February 9, 2015
By Marc Bussanich
New York, NY—The approximately 70 staff members represented by the Legal Services Staff Association entered this week still picketing MFY Legal Services on 299 Broadway because management didn’t propose a counteroffer over the weekend.
The union, which is part of the United Automobile Workers Local 2320, issued a statement early on Monday morning that the strike would continue until management stops stalling. According to the statement, there was progress between the union and the employer on Thursday because MFY addressed some of the union’s demands for pay equity, but by Friday management hadn’t made a complete counteroffer. The union told MFY they were willing to negotiate over the weekend; management declined and said they would make a counteroffer over the weekend, but they never did.

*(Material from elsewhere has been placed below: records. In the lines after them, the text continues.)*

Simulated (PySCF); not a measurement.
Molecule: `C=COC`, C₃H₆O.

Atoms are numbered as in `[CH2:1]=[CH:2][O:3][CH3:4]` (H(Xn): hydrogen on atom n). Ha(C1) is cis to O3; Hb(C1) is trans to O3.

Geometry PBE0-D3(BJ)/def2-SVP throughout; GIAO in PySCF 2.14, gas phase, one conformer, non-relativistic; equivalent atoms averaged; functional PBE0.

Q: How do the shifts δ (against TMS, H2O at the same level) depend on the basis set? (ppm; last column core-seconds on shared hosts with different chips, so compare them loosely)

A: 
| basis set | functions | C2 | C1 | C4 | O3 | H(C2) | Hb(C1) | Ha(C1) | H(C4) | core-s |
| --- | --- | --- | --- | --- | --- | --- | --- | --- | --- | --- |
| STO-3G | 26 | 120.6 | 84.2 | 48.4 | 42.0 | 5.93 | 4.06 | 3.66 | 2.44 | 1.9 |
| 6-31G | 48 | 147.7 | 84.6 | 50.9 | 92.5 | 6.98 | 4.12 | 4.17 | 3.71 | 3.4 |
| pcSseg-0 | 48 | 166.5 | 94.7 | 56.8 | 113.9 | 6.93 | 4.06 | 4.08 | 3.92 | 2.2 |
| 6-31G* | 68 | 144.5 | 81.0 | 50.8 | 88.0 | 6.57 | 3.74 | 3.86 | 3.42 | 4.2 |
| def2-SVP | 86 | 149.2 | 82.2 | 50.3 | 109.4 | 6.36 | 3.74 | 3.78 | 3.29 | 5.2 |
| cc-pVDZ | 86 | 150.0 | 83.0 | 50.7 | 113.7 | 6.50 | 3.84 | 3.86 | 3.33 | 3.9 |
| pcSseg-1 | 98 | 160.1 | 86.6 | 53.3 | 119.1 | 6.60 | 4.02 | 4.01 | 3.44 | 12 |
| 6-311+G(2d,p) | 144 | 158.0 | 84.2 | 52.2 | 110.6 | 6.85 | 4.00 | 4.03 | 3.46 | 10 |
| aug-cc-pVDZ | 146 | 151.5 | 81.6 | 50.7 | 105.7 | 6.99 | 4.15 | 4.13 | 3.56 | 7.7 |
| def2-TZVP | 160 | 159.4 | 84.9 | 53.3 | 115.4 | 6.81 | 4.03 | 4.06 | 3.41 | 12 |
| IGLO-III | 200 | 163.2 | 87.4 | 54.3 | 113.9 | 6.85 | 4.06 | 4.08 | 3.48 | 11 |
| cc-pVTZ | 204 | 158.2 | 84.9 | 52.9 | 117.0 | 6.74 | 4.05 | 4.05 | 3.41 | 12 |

In the accompanying video we interviewed MFY staff attorney Shafaq Khan, who explained the union’s decision to go on strike.
“There’s a couple of key points on why we’re on strike. One is to support staff equity. We’re a wall-to-wall union, which means that our attorneys, paralegals and support staff are all part of the same union. We want to make sure that our support staff’s experience is valued at the same level with the same importance that an attorney or paralegal’s experience is,” said Khan. “Second, we want to make sure that our senior, experienced staff sticks around so that means salary increases which keep up with the cost of living so that people can save money and make sure that legal services is not just a short stop before a real career, but rather a career in and of itself.”
According to a recent report in the New York Law Journal on February 3, MFY s Executive Director Jeanette Zelhof said that the non-profit law firm’s compensation was “among the highest in the nonprofit legal services sector” and that the firm pays the entire cost of staff members’ health insurance. But Khan said the current strike isn’t over the issue of healthcare costs.
“With regards to salary, they’ve offered us 2.25 percent per year, which is actually less than what they are paying now under the current contract. The pie is increasing, but our piece of that pie stays the same. If we want to make sure that experienced staff sticks around and that low-income New Yorkers are able to have the most experienced staff representing them in a moment of crisis, we have to make sure that salary increases are meaningful and reflect MFY’s great financial strength,” Khan said.